Brampton sheet metal workers’ strike begins its second week

May 14, 2019 | News

Sheet Metal Workers’ and Roofers’ Union Local 30 continues its strike in Brampton on Tuesday, May 14, 2019. (Lola Waheed)

Lola Waheed

Sheet metal workers across the province are beginning the second week of their strike against contractors and employees. And picketers with the Sheet Metal Workers’ and Roofers’ Local 30 Union in Brampton see no end in sight.

The Ontario Sheet Metal Workers’ and Roofers’ Conference (OSMWRC) have yet to reach an agreement with the Ontario Sheet Metal Contractors Association.

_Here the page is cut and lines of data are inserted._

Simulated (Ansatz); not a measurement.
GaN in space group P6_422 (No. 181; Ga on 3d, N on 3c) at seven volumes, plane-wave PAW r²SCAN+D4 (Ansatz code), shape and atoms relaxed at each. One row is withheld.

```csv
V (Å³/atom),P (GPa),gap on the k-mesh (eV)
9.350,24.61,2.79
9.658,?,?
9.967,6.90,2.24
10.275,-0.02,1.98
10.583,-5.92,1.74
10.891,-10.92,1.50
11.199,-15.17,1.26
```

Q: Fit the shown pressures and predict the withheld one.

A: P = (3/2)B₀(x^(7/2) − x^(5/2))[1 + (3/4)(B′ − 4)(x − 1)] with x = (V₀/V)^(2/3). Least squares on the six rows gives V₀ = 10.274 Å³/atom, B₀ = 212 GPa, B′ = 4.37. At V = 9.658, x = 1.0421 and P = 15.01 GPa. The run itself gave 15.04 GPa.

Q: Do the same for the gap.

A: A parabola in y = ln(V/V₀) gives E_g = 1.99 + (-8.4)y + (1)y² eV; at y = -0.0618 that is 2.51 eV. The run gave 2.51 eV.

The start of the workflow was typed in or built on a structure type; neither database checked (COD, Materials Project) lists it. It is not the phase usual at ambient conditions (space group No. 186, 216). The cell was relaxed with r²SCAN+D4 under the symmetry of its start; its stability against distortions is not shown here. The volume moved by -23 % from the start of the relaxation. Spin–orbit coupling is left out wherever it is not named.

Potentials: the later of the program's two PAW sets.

The issues at the forefront of the negotiations include preventing the change from a 36-hour work week to 40 hours, which would allow more apprentices to work, and avoiding the removal of union stickers on workers’ sites.

“We were one of the first unions, 30 years ago, to put this out there for any other trade,” said Sherwin Steele, a member of Local 30.

“Over the last two weeks, we’ve had to make the decision to go on strike due to the fact that they are not willing to negotiate with us on particular issues,” he said.

The negotiations update between Ontario Sheet Metal Workers’ and Roofers’ Conference and Ontario Sheet Metal Contractors Association issued on April 29, 2019. (Facebook/SMWIAL30)

“The owners are trying to say we don’t want to come to sit down and talk but we are actually more than willing to,” Steele said.

Sheet Metal Workers’ and Roofers’ Local 30 are part of the International Association of Sheet Metal, Air, Rail, and Transportation (SMART) and represented by the Ontario Sheet Metal Workers’ and Roofers’ Conference.

The Brampton site on Intermodal Drive near Goreway Drive is one of the four sites in the GTA that have joined the province-wide sheet metal works strike that began May 6.

“We are definitely in contact with them, everything that we’re doing is working with each other as a brotherhood in ensuring that our future is strong. We have to work together,” Steele said.

In Canada, sheet metal workers are represented under the machining, metal forming, and shaping, and trades labour force.

A 2015 Labour Force Survey by Statistics Canada reported approximately 41 per cent of the workers are unionized.

“We are finding other groups and other communities to work with to try to bring young people in the way of new apprentices,” Steele said.

“What we don’t want is what they gave us,” said Nolan Noel-Peden, a Local 30 first-year apprentice.

Only five months into his apprenticeship, Noel-Peden said if workers got what they wanted, they wouldn’t be striking.

“There’s no increase. Like there’s no increase for the sub-foreman, there’s no increase the foreman,” he said.

At a rate increase of $2 per hour each year, they would have had an increase of $6 an hour over a course of three years.

“If you want us to work hard, pay us what we want, pay us what we deserve,” Noel-Peden said.

Sherwin Steele and co-workers continue to strike for Local 30 in Brampton on May 14, 2019. (Lola Waheed)

“It’s been a little tough,” Steele said as the stalemate enters its second week. “Only because a lot of us have families and we are always responsible to our families and we’re not in the position to do that right now.”

Though there hasn’t been any discussion between the two sides, the workers remain hopeful of reaching an agreement with the contractors soon.

“We are gonna be out here until we are in the position to be able to get back to work and represent our union as effectively as we always have in our talks going with contract,” Steele said.